2. The C-level node structure is converted into an object of the R language through handler functions.
library(XML)
parsed_fortune <- htmlParse(fortune)
parsed_fortune <- htmlParse(fortune, encoding = "UTF-8")
class(parsed_fortune)
## [1] "HTMLInternalDocument" "HTMLInternalDocument" "XMLInternalDocument"
## [4] "XMLAbstractDocument"
parsed_fortune
## <!DOCTYPE HTML PUBLIC "-//IETF//DTD HTML//EN">
## <html>
## <head><title>Collected R wisdoms</title></head>
## <body>
## <div id="R Inventor" lang="english" date="June/2003">
## <h1>Robert Gentleman</h1>
## <p><i>'What we have is nice, but we need something very different'</i></p>
## <p><b>Source: </b>Statistical Computing 2003, Reisensburg</p>
## </div>
##
## <div lang="english" date="October/2011">
## <h1>Rolf Turner</h1>
## <p><i>'R is wonderful, but it cannot work magic'</i> <br><emph>answering a request for automatic generation of 'data from a known mean and 95% CI'</emph></p>
## <p><b>Source: </b><a href="https://stat.ethz.ch/mailman/listinfo/r-help">R-help</a></p>
## </div>
##
## <address>
## <a href="http://www.r-datacollectionbook.com"><i>The book homepage</i></a><a></a>
## </address>
##
## </body>
## </html>
##
Asking what information we are interested in and identifying where the information is located in a specific document
Tailoring a query to the document and obtaining the desired information
(Re)casting the extracted values into a format that facilitates further analysis
XPath is a query language that is useful for addressing and extracting parts from HTML/XML documents.
library(XML)
parsed_fortune <- htmlParse(file=fortune)
print(parsed_fortune)
## <!DOCTYPE HTML PUBLIC "-//IETF//DTD HTML//EN">
## <html>
## <head><title>Collected R wisdoms</title></head>
## <body>
## <div id="R Inventor" lang="english" date="June/2003">
## <h1>Robert Gentleman</h1>
## <p><i>'What we have is nice, but we need something very different'</i></p>
## <p><b>Source: </b>Statistical Computing 2003, Reisensburg</p>
## </div>
##
## <div lang="english" date="October/2011">
## <h1>Rolf Turner</h1>
## <p><i>'R is wonderful, but it cannot work magic'</i> <br><emph>answering a request for automatic generation of 'data from a known mean and 95% CI'</emph></p>
## <p><b>Source: </b><a href="https://stat.ethz.ch/mailman/listinfo/r-help">R-help</a></p>
## </div>
##
## <address>
## <a href="http://www.r-datacollectionbook.com"><i>The book homepage</i></a><a></a>
## </address>
##
## </body>
## </html>
##
A tree perspective on parsed_fortune
getwd()
## [1] "/Users/shinlee/Dropbox/2020_Class/fall/big data journalism/R"
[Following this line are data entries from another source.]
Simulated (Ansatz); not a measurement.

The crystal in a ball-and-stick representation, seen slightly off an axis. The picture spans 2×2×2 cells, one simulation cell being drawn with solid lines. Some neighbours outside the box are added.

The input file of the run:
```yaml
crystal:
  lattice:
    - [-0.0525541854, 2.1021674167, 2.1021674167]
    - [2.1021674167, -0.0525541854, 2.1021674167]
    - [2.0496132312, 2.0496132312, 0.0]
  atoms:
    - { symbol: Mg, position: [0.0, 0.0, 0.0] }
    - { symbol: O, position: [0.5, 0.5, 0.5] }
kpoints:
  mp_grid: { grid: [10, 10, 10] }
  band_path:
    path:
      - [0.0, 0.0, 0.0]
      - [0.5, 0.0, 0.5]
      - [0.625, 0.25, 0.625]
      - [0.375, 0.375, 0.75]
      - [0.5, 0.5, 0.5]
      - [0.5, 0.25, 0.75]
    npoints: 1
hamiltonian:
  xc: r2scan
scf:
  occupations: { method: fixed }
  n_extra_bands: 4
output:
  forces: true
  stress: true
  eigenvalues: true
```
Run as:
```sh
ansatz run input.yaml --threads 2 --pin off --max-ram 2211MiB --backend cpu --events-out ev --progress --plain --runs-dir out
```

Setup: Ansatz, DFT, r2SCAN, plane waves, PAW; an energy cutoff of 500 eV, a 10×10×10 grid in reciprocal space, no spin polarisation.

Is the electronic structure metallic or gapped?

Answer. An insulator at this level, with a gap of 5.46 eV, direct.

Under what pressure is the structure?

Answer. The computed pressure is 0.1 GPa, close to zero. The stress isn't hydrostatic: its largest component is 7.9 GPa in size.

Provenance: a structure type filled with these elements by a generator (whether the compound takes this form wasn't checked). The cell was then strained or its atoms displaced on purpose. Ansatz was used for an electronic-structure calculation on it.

xpathSApply(doc = parsed_fortune, path = "/html/body/div/p/i")
## [[1]]
## <i>'What we have is nice, but we need something very different'</i>
##
## [[2]]
## <i>'R is wonderful, but it cannot work magic'</i>
xpathSApply(parsed_fortune, "//body//p/i")
## [[1]]
## <i>'What we have is nice, but we need something very different'</i>
##
## [[2]]
## <i>'R is wonderful, but it cannot work magic'</i>
xpathSApply(parsed_fortune, "//p/i")
## [[1]]
## <i>'What we have is nice, but we need something very different'</i>
##
## [[2]]
## <i>'R is wonderful, but it cannot work magic'</i>
Relative path statements result in complete traversals of the document tree, which is rather expensive computationally and decreases the efficiency of the query. So, if speed is an issue to your code execution, it is advisable to express node locations by absolute paths
xpathSApply(parsed_fortune, "/html/body/div/*/i")
## [[1]]
## <i>'What we have is nice, but we need something very different'</i>
##
## [[2]]
## <i>'R is wonderful, but it cannot work magic'</i>
xpathSApply(parsed_fortune, "//title/..")
## [[1]]
## <head>
## <title>Collected R wisdoms</title>
## </head>
xpathSApply(parsed_fortune, "//address | //title")
## [[1]]
## <title>Collected R wisdoms</title>
##
## [[2]]
## <address>
## <a href="http://www.r-datacollectionbook.com">
## <i>The book homepage</i>
## </a>
## <a/>
## </address>
node1/relation::node2
xpathSApply(parsed_fortune, "//a/ancestor::div")
## [[1]]
## <div lang="english" date="October/2011">
## <h1>Rolf Turner</h1>
## <p><i>'R is wonderful, but it cannot work magic'</i> <br/><emph>answering a request for automatic generation of 'data from a known mean and 95% CI'</emph></p>
## <p><b>Source: </b><a href="https://stat.ethz.ch/mailman/listinfo/r-help">R-help</a></p>
## </div>
xpathSApply(parsed_fortune, "//a/ancestor::div//i")
## [[1]]
## <i>'R is wonderful, but it cannot work magic'</i>
xpathSApply(parsed_fortune, "//p/preceding-sibling::h1")
## [[1]]
## <h1>Robert Gentleman</h1>
##
## [[2]]
## <h1>Rolf Turner</h1>
xpathSApply(parsed_fortune, "//title/parent::*")
## [[1]]
## <head>
## <title>Collected R wisdoms</title>
## </head>
Visualizing node relations
Predicates are simple functions that are applied to a node’s name, value, or attribute, and which evaluate whether a condition is true or false.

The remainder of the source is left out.